At the Blog
On Monday, Gaurav Mukherjee argued that an upcoming Supreme Court case about the first religious charter school in the United States reflects a broader contest over how law structures public responsibility and private power.
On Tuesday, Beth Popp Berman reflected on the current predicament of many academics: if the recent past is no longer a useful guide to seeking change in the present, what good is policy-adjacent scholarship?
And on Thursday, Evan Bernick explained why Trump’s executive order on birthright citizenship is not merely unconstitutional — it is an effort to perpetrate the very evils that abolitionists and Republicans sought to eradicate from our constitutional order.
In LPE Land
A reminder that this weekend (starting today!), the Systemic Justice Project’s 2025 conference will taking place at HLS on Facing the Future: Organizing and Lawyering for Justice.

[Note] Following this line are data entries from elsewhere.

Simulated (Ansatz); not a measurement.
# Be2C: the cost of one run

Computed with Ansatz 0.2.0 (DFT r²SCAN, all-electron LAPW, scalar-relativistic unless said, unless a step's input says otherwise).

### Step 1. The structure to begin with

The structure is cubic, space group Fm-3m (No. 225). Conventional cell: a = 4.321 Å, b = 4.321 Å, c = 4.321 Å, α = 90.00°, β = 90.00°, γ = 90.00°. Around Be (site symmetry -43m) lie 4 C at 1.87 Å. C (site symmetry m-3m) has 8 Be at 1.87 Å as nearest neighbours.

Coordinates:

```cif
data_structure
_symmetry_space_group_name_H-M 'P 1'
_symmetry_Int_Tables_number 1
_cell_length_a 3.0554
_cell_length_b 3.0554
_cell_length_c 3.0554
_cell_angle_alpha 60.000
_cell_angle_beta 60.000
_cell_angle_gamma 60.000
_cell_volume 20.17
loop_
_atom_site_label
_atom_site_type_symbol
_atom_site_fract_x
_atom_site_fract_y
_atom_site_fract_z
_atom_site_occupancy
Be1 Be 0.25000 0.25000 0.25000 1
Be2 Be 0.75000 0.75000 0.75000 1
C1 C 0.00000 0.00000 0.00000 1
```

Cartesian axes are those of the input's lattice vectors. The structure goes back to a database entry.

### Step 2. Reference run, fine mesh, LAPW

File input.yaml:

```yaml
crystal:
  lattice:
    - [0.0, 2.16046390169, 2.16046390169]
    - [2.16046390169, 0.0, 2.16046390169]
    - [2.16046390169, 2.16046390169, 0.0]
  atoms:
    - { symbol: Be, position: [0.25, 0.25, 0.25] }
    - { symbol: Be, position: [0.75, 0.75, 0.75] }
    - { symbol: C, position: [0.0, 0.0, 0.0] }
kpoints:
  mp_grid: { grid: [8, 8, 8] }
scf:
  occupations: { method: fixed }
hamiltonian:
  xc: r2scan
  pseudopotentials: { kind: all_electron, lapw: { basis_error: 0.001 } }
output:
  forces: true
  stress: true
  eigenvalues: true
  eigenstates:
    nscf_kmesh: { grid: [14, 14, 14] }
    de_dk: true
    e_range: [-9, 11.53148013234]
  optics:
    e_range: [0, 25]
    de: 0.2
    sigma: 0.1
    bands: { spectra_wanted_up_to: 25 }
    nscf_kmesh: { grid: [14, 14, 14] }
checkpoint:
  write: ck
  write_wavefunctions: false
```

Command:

Good news if you missed our event with Dean Spade this week: on February 12, he’ll be discussing his new book Love in a F*cked-Up World: How to Build Relationships, Hook Up, and Raise Hell Together with Angela Harris and Adrienne Davis, as part of Seattle University School of Law’s Organizing & Advocacy for Justice Virtual Speaker Series.
Cool CFP Alert: Over at the Socio-Economic Review, Vanessa Ogle, Brooke Harrington, and Kimberly Kay Hoang are planning a special issue on offshore finance. Submissions due May 15.
In the Guardian, Jan-Werner Müller on our increasingly visible oligarchs.
In the LRB, Laleh Khalili on Trump’s imperialist fantasies.